Wednesday, December 9, 2015

Ad nos ad salutarem

Someday I would like to play this:
Fantasy and Fugue on the Chorale “Ad Nos, ad salutarem undam” (Franz Liszt)


One of the perverse ways in which my mind has always worked is that when I am the busiest, that is when I have ideas about Big Projects, especially recitals. I am committed to play in the Lenten series for 2016 across town on the Casavant at the Congregational Church, and I must come up with something to do. There are easier things that I could do than this, but it is what this day I would love to attempt. I was thinking of it all night and on the bus ride into town this morning.

Among the organ music of Liszt, three pieces tower above the rest. The third (Variations on “Weinen, Klagen, Sorgen, Zagen”) I have played. The second (Prelude and Fugue on B.A.C.H.) is probably the best-known, and for that reason I am not much interested in attempting it. The first, written in 1850, is the “Ad Nos,” based on a chorale from the opera “The Prophets” by Louis Meyerbeer, one of the most noted composers of that era (and now almost forgotten). I have the score – it is in the same volume as the other two works, comprising 48 pages, some of it visually intimidating – I have looked at it and "read" parts of it mentally, but I have never heard this piece in performance, or even on a recording.

The modern musician in such a state does what I did this morning: I went to YouTube. There one may find a number of recordings. The one I linked at the beginning of this page is by Daniel Roth, in live performance on the masterpiece of Cavaille-Coll, the five-manual instrument at St. Sulpice in Paris.

Being a mechanical action (with Barker levers) instrument, Roth here employs two stop assistants, one on each side, each with multiple-page lists of stop changes, which Roth calls out to them as he plays. It is fascinating to watch them negotiate this long, complex work. It is a task that would be much easier on an instrument with electric stop action (at the least, if not some form of electric key action). But Liszt had no such action at his disposal. When he played it at the organ, he probably had stop assistants as one sees here.

There are two gaps in the recording, which is from the video archives of St. Sulpice, and there are doubtless many YouTube versions with better sound quality – I have sampled one by Dame Gillian Weir which is quite good, played at the Royal Albert Hall, and that recording includes the score so one can read the music as it plays. But the “behind the scenes” nature of this recording at St. Sulpice makes it especially interesting, at least to me. And it is a live recording. And, amazingly, it is a part of the Liturgy, a postlude. As the recording begins (and as Roth and his assistants busily prepare the stops), one hears the priests off somewhere down front, chanting the ending of the Mass. I marvel at the sort of Liturgy and Place that would support a major thirty-minute work as a postlude. Blessings be upon them!

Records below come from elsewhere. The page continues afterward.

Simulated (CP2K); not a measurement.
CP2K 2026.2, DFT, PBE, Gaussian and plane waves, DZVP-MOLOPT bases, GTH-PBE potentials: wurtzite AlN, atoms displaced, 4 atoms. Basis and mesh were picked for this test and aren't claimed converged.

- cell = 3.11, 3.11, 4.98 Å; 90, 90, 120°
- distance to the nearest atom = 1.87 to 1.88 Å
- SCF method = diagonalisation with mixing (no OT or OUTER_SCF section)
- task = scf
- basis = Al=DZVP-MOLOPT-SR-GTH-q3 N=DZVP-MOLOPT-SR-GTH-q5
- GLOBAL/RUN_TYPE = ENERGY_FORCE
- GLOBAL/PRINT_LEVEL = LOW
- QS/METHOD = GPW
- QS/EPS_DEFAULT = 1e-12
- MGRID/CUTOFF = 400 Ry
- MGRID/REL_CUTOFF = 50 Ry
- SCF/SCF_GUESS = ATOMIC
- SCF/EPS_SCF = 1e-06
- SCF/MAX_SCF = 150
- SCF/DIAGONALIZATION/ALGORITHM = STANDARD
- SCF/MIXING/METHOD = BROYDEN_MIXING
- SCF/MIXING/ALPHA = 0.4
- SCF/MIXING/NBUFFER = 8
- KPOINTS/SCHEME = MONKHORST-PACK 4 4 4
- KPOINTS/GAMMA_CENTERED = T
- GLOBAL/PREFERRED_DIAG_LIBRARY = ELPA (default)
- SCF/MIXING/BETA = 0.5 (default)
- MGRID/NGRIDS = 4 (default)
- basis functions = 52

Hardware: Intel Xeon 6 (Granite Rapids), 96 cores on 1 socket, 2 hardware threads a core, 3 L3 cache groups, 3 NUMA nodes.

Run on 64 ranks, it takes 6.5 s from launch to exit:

It is enjoyable to watch Roth squinting through his glasses at the score, singing along with some of the melodies, most of all playing in the Grand Manner that such music (and such an instrument) require. At the end, he asks one of the assistants about the time, and he holds his wristwatch where Roth can read it – even as he is playing the final majestic chords. I wonder if they had to clear out for another Mass, and the long postlude was pushing the available time? Or perhaps he had to clear his mind and play the next Mass himself? That sort of thing is part of being an Organist – one always must have the external circumstances in a part of one’s mind, much more so than other classical performers.

As for my undertaking of the Ad Nos, it may come to naught like most of my Big Projects. I have other responsibilities between now and Lent, and I have pencilled in one of the large movements from the Livre du Saint-Sacrement of Messiaen for the April Evensong, which would be new to me and require quite a bit of work – I may not be up to doing both it and the Liszt. But I am growing old, and will not have many more opportunities to play such works as these; if not now, when?